CS 312 - Practical DB II

Goals

Learn how to make multiple tables in the database
Learn about implementing join tables and querying them
Learn a little more about Promises and asynchronous code

Background

In the database lecture, I talked about various data relationships, but in our database practical, we used a very basic data model that only had a single table. As the real strength of using a relational database in the first place is being able to do data modeling, I wanted you to have an example that went a little farther.

Prerequisites

Visit the Practical DB II page on Replit (or click the 'Start Project' link for Practical DB II on our team page).
Click through to the GitHub classroom assignment to create your private repository.
Return to the assignment on Replit and go to the Version Control panel.
Click the button to create a new git repository (not the one for connecting to an existing repo) OR type git init in the shell.
Commit the current state of the practical to your repository.
Open the shell and follow the instructions on your GitHub repository for connecting an existing repository:
1. git remote add origin repo-name where repo-name is the name of your repository (e.g., https://github.com/csci312-s21/practical-dbii-ChristopherPAndrews.git)
2. git branch -m main
3. git push -u origin main

Overview

In this practical, we are going to add genres to FilmExplorer. The film objects that we have been passing around have a property called genre_ids, which is an array of numbers. These correspond to a list of genres available through the MovieDB's API. This list is pretty small, and we could just include a lookup table in the client and look up the genres when we display the films. However, in the interest of giving you a data modeling example, we are going to store them in the database.

Data modeling

There is a many-to-many relationship between films and genres: films can have several genres and a genre can contain several films. We will model this in the database with three tables:

Film: this table contains all of the film properties we are used to like id, title, etc... it will not contain any genre information
Genre: this table contains genre ids and their related names
FilmGenre: this table is the join table that ties the other two together. It has two foreign keys that refer to the id fields of the two other tables.

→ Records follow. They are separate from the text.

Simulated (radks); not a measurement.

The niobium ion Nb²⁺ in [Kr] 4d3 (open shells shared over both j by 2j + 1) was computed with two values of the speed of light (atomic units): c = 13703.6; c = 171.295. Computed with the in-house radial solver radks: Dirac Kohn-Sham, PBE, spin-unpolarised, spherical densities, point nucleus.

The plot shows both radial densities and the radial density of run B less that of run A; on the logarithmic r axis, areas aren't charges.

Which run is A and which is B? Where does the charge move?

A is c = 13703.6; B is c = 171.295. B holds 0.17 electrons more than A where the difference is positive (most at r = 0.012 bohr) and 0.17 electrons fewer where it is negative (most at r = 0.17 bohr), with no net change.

When we pull films out of the database, we will denormalize the data. In other words, we will combine these three tables together to produce film objects that include a list of the genre names associated with the film.

Set up the database

The first step will be the same first step we took before -- invoke npx knex init to create the knexfile.js.

Update the knexfile.js to look like this:


module.exports = {
  development: {
    client: "sqlite3",
    connection: {
      filename: "./filmexplorer.sqlite3",
    },
    useNullAsDefault: true,
  },

  test: {
    client: "sqlite3",
    connection: ":memory:",
    useNullAsDefault: true,
  },

  production: {
    client: "pg",
    connection: process.env.DATABASE_URL,
    migrations: {
      directory: "./migrations"
    },
    seeds: {
      directory: "./seeds"
    },
    ssl: {
      require: true,
      rejectUnauthorized: false
    }
  },
};

Note that this is virtually identical to what we had before, except that we do not have a special directive for handling the seeding for tests (we will just stick with the same seed as we use for development).

The migration

The next step is to create the migration with npx knex migrate:make films. Recall that the purpose of this step is to specify the schema for our tables. Here is the up for the migration:

exports.up = function(knex) {
    return knex.schema.createTable("Film", table => {
        table.integer("id").unique().notNullable();
        table.string("title").unique().notNullable();
        table.text("overview");
        table.string("poster_path").notNullable();
        table.float("vote_average");
        table.integer("rating");
        table.string("release_date");
      })
      .createTable("Genre", table=>{
        table.integer("id").unique().notNullable();
        table.string("name").unique().notNullable();
      })
      .createTable("FilmGenre", table =>{
        table.integer("film_id");
        table.integer("genre_id");
        table.foreign("film_id").references("Film.id").onDelete("CASCADE");
        table.foreign("genre_id").references("Genre.id").onDelete("CASCADE");
      });
};

There are a couple of things worth noting in here. First, we are specifying all three tables in the same migration. Migrations should be organized around functionality in the project. We can create multiple tables by chaining createTable commands together.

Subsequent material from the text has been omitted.